Oh America, you’ve just taken the big plunge. We’ve re-written the tax code without a single hearing, without expert testimony, without any review. We’ve adopted the Kansas tax plan, pushing forward ideas like the Laffer Curve and Dynamic scoring from the Double-A minor ball into the big leagues.
But, before the tax plan comes into action, you’re going to see a lot of Republican celebration about how awesome this tax scheme is going to be.
Before you enter into that discussion, there are a few points I’d like to make about how we even discuss the Trump Tax Scheme.
Let’s be clear about something. A plan implies as though we have a good understanding of the overall outcome and we have a plan on how to deal with it. The Republican Tax Scheme is NOT a plan. At best, it is a tax scam and the results are pretty well known:
In 2012, Kansas lawmakers, led by Gov. Sam Brownback, a Republican, enacted a tax cut that eliminated state income taxes entirely for pass-through entities — such as sole proprietorships and limited liability partnerships — which are taxed at the owner’s individual income tax rate. The law also lowered individual income tax rates, cutting the top rate to 4.9 percent from 6.4 percent.
The tax package reduced state revenue by nearly $700 million a year, a drop of about 8 percent, from 2013 through 2016, according to the Kansas Legislative Research Department, forcing officials to shorten school calendars, delay highway repairs and reduce aid to the poor. Research suggests the package did not stimulate the economy, certainly not enough to pay for the tax cut. This year, legislators passed a bill to largely rescind the law, saying it had not worked as intended.

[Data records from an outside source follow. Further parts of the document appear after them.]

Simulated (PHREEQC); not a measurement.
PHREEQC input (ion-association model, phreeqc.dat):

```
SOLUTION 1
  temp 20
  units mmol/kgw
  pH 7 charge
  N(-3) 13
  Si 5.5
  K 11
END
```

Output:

A cut implies that people see a reduction of taxes. This is also not, in fact, a cut for many. This is a tax EXEMPTION for those who the most wealthy, who will now be paying ZERO. Zero is not a tax cut. Zero is tax exemption.
The tax scheme isn’t the conclusion. It’s part one.
If you think the tax scheme is really the conclusion, everything the Republicans want, I ask you again to look at Kansas and Louisiana. Here is what will happen next. With a $1.5 Trillion dollar deficit created, the solution is to start cutting services to make up the difference. In Kansas, education suffered:
“Nearly one-quarter of all Kansas public school students (and higher numbers of harder-to-educate students) are currently failing to meet the state’s standards and are being denied a constitutional education,” Rupe said in a statement.
Governor Sam Brownback decried the ruling.
“Today’s court decision is yet another regrettable chapter in the never ending cycle of litigation over Kansas school funding,” he said in a statement. “The court should not substitute its decision for that of the legislature.”
Finding more money for schools may be difficult in Kansas given the legislature hiked income tax rates over Brownback’s veto in June to address big budget gaps.
Services have to be cut in order to make up the difference.
The tax scheme can never fail. You just have to wait for the ship to come in.
Facing budget implosion, Kansas Republicans bailed on Gov. Sam Brownback’s tax plan, moving to set the state back up on economic footing that could be survivable. You’d think that would be the end of the story, right? Nope. For some of the strongest supporters, the question isn’t “why didn’t this work” the question is: “why didn’t you give this more time to work.” In the years of the Trump administration ahead, this is going to be a signature talking point: “Just give it time”.
While the argument continues to get made, you’re going to see a lot of blame for why it isn’t working — and that blame will be set right at you, you liberal person you. You aren’t spending enough. You aren’t enough of a consumer. You use too much in government services. You favor others who use government services, or in the mind of Kris Kobach, there may be millions upon millions of refugees and brown persons who are getting an ‘unfair share’.
Waiting for his ship to come in…
Here’s the truth
The ship never comes in. The government will just go further in debt, and the US will sell more and more of our bond, mortgage, and consumer debt to foreign entities.
The government will immediately need to move to cut services, often those that help the poor first. While it is true the Government could cut other items — military contracts, etc. wake me up when those things happen.
There is no trickle down. Companies will get billions of dollars in tax breaks; great. Pass through entities will be easy. And, their interest in raising wages? Almost none. Shareholders and others may benefit, but workers? Not so much. In fact, under this scheme, like the Kansas scheme, businesses will be rewarded for more automation, and the businesses that benefit most are already automating a lot of their process. So, tough news for the little guy.
This isn’t a tax “plan” it’s a tax scheme. This isn’t a tax “cut” it’s an exemption and a giveaway.
And, unlike Kansas, which figured in roughly $2B in “Dynamic Scoring” (and missed by about $1.9B) , we’re going to try and dynamic score more than a trillion.
Any idea how this turns out before we stop looking for the ship to come in?